Camp one is very much “Act Now!” Create whatever efficiencies necessary to fast-track new paths to profit. Basically, from a short-term operational standpoint, anything that a) somewhat aligns with shifting business priorities and b) immediately impacts the bottom line…goes.
Then there’s the more future-focused, proactive group of campers who have a bigger, typically more costly, vision around long-term resilience strategies. And they don’t want dead end stop-gaps or disruptive network Band-Aids getting in the way.
Here’s a graph that illustrates the divide:
The key takeaway: Both camps are right. How can that be? Simply put, it’s not an either/or situation. There’s nothing wrong with creating efficiencies to strengthen the supply chain and help immediate short-term revenue plays as long as it doesn’t interfere with the bigger plans that involve the long-term health and resilience of your organisation.
Related: Is Your Organisation As Resilient As You Think?
Dedicated time and effort: the only way forward
The 2022 Economist Impact research shows evidence of some businesses centralising this function with a chief officer or head of resilience. While at the same time, other companies are decentralising with more mid-level executive teams. Like most things, there are pros and cons either way. The trick is finding out what works best for your organisation—and sticking to it with dedicated full-time talent whose job it is to shine new light on this necessary part of doing modern business.
A few more sobering facts from the survey:
- 75% of leaders believe their organisation can withstand another major future disruption.
- However, only 15% involve the heads of their departments in these initiatives.
- And then only 12% of respondents say they’ve got any sort of resilience committee involved.

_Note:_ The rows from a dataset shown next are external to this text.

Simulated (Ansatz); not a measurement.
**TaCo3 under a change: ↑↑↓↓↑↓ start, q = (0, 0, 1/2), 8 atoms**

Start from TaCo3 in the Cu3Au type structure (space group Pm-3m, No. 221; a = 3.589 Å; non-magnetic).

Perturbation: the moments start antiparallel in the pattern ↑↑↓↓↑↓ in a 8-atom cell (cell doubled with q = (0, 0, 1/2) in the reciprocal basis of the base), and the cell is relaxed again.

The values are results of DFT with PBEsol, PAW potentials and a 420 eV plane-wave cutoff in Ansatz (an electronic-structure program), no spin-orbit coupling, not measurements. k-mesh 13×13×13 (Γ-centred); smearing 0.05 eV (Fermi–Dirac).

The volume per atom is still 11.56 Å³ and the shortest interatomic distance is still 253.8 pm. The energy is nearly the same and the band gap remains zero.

No matter where you stand (in operations, sales, marketing, or the C-suite), blind optimism on this topic won’t help. The effort, the strategy, and the implementation all need to be sustained. Without consistent top-down support, it’s nearly impossible to be prepared for the next global disruption—and to stay profitable in our current state of constant change.
However, if you coordinate a unified vision (with existing success metrics) across functions, teams, and time zones—and put real budget behind it—then the potential long- and short-term solutions have a much higher chance of getting implemented.
So no matter which way or how hard the hurricane winds of disruption are blowing, your organisation will be ready and resilient enough to withstand anything.